The No Child Left Behind Act (NCLB) has the potential to improve many of America’s schools, but this potential is currently undermined by serious flaws in how the program evaluates school performance. Because NCLB’s measurement system compares only students’ performance at a single point in time against state-determined standards, the information generated on school performance is often misleading and creates perverse incentives for states to lower their expectations.
Fortunately, new measures of school performance based on the academic progress made by individual students over time offer a promising alternative to the law’s current approach. And a recently announced NCLB pilot program allowing up to ten states to use growth-based school accountability models represents an important step toward making the law more effective. But the pilot’s effectiveness will depend ultimately upon whether the Department of Education allows states sufficient flexibility in devising such alternative accountability schemes.
Policy Brief #149
An NCLB Primer
NCLB’s overarching goal is that all American students reach math and reading proficiency by 2014. As a condition of receiving federal aid, the law places three key requirements on the states: to assess the performance of all students annually in grades three through eight and once in high school against state-determined proficiency standards in math and reading; to disclose the results to the public; and to sanction and eventually intervene in schools and districts where students (or one of several student subgroups) fail to meet statewide performance goals. In short, NCLB mandates that states adopt comprehensive accountability systems for identifying and improving underperforming schools.

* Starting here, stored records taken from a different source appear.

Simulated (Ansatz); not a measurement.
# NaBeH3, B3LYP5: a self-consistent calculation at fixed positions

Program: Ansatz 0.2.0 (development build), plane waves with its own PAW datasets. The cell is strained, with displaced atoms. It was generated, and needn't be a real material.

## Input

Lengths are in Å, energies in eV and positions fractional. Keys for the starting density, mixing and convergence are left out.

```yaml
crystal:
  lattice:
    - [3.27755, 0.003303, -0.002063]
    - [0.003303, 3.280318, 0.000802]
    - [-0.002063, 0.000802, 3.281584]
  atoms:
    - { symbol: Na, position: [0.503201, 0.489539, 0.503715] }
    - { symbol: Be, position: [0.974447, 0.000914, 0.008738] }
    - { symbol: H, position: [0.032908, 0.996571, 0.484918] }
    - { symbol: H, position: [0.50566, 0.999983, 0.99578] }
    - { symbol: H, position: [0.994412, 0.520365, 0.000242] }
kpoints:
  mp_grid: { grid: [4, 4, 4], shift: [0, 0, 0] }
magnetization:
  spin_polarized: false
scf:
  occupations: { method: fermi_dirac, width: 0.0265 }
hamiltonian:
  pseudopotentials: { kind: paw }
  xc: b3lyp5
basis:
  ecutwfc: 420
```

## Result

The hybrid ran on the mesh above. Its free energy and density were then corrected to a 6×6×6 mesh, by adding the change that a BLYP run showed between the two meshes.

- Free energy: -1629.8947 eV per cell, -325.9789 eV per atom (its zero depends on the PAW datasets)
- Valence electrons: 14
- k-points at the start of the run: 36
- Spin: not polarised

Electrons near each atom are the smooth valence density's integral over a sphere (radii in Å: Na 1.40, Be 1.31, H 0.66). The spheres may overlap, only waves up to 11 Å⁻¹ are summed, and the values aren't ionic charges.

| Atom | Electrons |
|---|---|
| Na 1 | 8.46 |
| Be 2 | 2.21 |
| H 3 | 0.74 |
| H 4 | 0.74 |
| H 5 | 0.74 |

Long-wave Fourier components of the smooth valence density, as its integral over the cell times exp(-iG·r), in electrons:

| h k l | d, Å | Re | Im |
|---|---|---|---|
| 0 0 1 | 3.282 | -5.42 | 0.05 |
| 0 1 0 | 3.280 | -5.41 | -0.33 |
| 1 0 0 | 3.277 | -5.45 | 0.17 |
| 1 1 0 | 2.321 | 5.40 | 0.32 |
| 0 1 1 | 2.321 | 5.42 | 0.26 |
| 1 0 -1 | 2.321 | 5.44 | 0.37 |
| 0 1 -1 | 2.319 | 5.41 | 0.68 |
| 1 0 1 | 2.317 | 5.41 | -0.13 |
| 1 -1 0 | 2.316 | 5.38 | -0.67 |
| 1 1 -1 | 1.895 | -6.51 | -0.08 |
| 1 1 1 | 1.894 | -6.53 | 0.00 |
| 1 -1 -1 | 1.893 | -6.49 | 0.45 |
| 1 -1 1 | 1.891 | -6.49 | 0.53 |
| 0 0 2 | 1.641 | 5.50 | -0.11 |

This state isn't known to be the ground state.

Less than four years after the path-breaking law’s passage, it remains too soon to assess definitively its impact on student achievement. There is little doubt, however, that by providing a wealth of new information about the performance of students against state standards, NCLB has shined a light on ethnic and racial disparities in achievement in both urban and suburban schools, while creating new pressure for reform and innovation. The law has thus maintained the support of the Education Trust, the Council of Great City Schools, the Citizens’ Commission on Civil Rights, and other respected advocates for disadvantaged students from across the political spectrum.
Yet NCLB also has its detractors. The teachers unions and a growing number of states and school districts are working actively to soften key provisions, to use them as leverage to extract more federal dollars for public education, or to do both at once. Congressional Democrats allege that the Bush Administration has not spent the money it promised on the law’s implementation, even as legislatures in several Republican-dominated states complain of an unwarranted federal intrusion.
While some of these objections are no doubt questionable, another line of criticism must be taken more seriously. Many policy-makers and researchers who are sympathetic with the law’s goals and its emphasis on annual testing are nonetheless unhappy with NCLB’s specific approach. Officials in various states contend that if allowed greater flexibility, they could do a better job of determining which of their schools are improving student achievement and narrowing gaps between lowperforming and high-performing student subgroups. Unfortunately, their particular concerns are frequently ignored in mainstream discussions.
An Unfunded Mandate?
Indeed, public debate over NCLB has focused not on the substance of the law’s accountability system, but rather on the money allocated to put it in place. A point of contention in the 2004 presidential campaign, the issue has remained in the public eye in part as a result of separate lawsuits filed in 2005 by the National Education Association and the state of Connecticut, lawsuits alleging that the law is an unfunded mandate and requesting relief. Are such allegations credible? More to the point, is more federal money what is needed to improve American education?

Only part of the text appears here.